How to find the first repeating element in an array of integers

An array in C++ stores multiple values of the same data type in a single variable. We can also say it's a collection of similar items. These items of the same data types in an array are its elements. We can access these elements using the index of the array.

A pictorial representation of arrays is shown below:

The length of this array is 5.
The data type of values stored in this array is an integer.

Find the first repeating element

Given an array of $n$ integers, print the first repeating element from the array. There are many ways to solve this problem, but we'll opt for the most efficient one:

Method 1: Use a nested loop, the outer loop will pick an element one by one, and the inner loop will check if the element is repeated. It will break the loop and print the element.

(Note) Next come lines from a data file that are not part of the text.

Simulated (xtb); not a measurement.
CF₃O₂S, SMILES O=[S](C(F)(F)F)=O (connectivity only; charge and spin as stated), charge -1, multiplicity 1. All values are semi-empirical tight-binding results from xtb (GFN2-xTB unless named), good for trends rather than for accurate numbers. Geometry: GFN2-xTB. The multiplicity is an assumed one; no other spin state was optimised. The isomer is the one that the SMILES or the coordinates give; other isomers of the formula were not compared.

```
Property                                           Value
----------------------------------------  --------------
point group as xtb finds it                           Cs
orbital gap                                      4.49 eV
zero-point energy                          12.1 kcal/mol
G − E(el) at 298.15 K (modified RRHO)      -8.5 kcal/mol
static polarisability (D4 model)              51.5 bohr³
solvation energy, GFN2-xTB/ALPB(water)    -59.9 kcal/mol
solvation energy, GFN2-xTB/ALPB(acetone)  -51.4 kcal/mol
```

Method 2: Use hashing, traverse the given array from right to left, and if the element is already in the hash set, update the minimum index. Otherwise, add that element to the hash set.

Proposed solution

Let's pick the first method to solve this problem:

Steps

Use a nested loop, and let the outer loop pick an element one by one.
The inner loop will check the occurrence of elements one by one.
If the repeated element is found, break the loop and print the element. If the element is not found, it will print No repeating element is found.

Code example

Let's look at the example below:

#include <iostream>
using namespace std;
int main() {
    int arr[] = {1, 2, 3, 3, 3, 6, 6};
    int n = sizeof(arr) / sizeof(*arr);
    for(int i=0;i<n;i++) // select an element
    {
      // j is intialized with i+1, because 'j = i' is the element itself to compare
      for(int j=i+1;j<n;j++) //traverse ahead and check for duplicate
      {
        // Comparing the element with whole array
        if(arr[i]==arr[j])
          {
            cout<<arr[i];
            return 0;
          }
      }
    }
    // If none of the element is repeating
    
  cout<<"No repeating integer found\n";
  
  return 0;
}

Explanation

In the code above:

Line 6: Intiliaze an array with repeating elements.
Line 7: Find the length of the array and store in the variable n.
Line 9: An outer for loop that iterates through each element of the array.
Line 12: An outer for loop that iterates through the whole array for every single element.
Line 16: Compare the ith element with the whole array.
Lines 18-19: Print the first repeating element and stop the iteration with return 0.
Line 25: Print "No repeating integer found\n" if the array have no repeating element.

Complexity

The time complexity is $O(n^2)$ .